Pesach can be divided into two words: Peh Sach, which means “the mouth speaks.” We are commanded to tell the story of the Exodus every year (Ex. 13:10). The Hebrew word Paroh (Pharaoh) can be divided into two words: Pe Rah, a “bad mouth.” Our affliction of the slavery in Egypt was characterized as Perach (difficult work) which can be read as two words: Peh Rach: “a loose mouth.” See James 3:1-18 for the damage that the tongue can and does cause.
The Exodus demonstrated G-d’s love for humanity, and the choices He allows us to make either to follow or ignore His rulings, statutes, laws, and commands. His intervention in the affairs of humankind throughout the Bible demonstrates His continued guidance, judgment, and kindness for the sake of the believers collective and individual redemption.
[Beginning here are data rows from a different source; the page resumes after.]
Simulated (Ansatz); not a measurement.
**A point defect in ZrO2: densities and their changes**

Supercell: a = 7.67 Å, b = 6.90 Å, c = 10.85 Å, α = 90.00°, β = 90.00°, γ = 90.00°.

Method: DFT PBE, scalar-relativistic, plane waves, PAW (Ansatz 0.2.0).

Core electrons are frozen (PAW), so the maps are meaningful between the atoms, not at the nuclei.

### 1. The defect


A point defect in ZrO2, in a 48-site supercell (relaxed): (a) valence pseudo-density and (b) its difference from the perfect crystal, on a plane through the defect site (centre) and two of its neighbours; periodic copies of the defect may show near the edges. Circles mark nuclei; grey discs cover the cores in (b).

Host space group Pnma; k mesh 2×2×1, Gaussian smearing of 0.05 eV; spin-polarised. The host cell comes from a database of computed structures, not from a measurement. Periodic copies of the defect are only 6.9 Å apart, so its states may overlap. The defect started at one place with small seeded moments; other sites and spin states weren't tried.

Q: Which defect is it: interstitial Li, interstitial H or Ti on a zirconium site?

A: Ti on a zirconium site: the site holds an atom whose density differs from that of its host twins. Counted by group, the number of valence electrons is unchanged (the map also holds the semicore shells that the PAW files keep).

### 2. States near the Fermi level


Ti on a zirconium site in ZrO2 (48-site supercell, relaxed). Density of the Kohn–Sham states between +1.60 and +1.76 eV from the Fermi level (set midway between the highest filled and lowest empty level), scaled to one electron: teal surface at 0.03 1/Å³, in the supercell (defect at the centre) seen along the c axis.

The answer to suffering is found in the book of Job and on the Seder table. On this festival of rejoicing in our redemption, symbols of suffering are included on the Seder plate. The bitter herbs, the salt water reminiscent of tears, the charoset resembling the mortar of the back-breaking labor, are before us. Yet the symbols of redemption and the symbols of suffering are intricately woven together and are inseparable. The charoset, representing mortar and enslavement is sweet. The karpas, representing new life, is dipped in the salt water. The bitter herbs are dipped in the charoset before eating. Rabbi Elazar said that he never understood why the Seder had to take place at night, until another Sage explained to him that only the totality of day and night, joy and suffering can produce the redemption (B’nei Brak). The Exodus was an introduction to the world to G-d; who He is and how He acts, always intervening for our ultimate welfare. Those who partake of the Seder taste the truth that suffering is an inextricable part of the process of redemption. Is suffering necessary? Yes. Does coming to the Truth of G-d’s Torah and following Yahshua abrogate the requirement that we must endure adversity to ascend to G-d? No. Is G-d really in charge today? Yes. 1 Corinthians 10:13 reads “No temptation has seized you beyond what people normally experience, and G-d can be trusted not to allow you to be tempted beyond what you can bear. On the contrary, along with the temptation he will also provide the way out, so that you will be able to endure.” 2 Corinthians 12:9-10 reminds us that G-d’s grace is sufficient for us through all adversities, and that His power is brought to perfection in weakness.
During this Pesach and feast of Unleavened Bread, let us strive for a higher level of spiritual freedom. Let each person decide before the Seder, “What am I enslaved to?” Some possible answers may include anger, peer approval, materialism, jealousy, self-destructive habits, fear of commitment, resentment, laziness in any context, dishonesty, greed, or the desire to control. As we partook of the Seder and continue celebrating this special time, let us each make a commitment to strive to improve and accomplish the changes we need to make. Then we can appeal to G-d to help us in our efforts to ascend in our relationship to YHVH/Yahshua as we descend in our narcissistic relationships with ourselves. Achieving real freedom requires realizing who we are and admitting that only YHVH/Yahshua is the One true G-d, and that He is the ultimate source of our liberation and everything else in the universe. By the way, The Feast of First Fruits is the culmination of the Pesach, and Feast of Unleavened Bread observance. May we be found to be faithful servants and arise to His Tallit in our lifetimes and soon.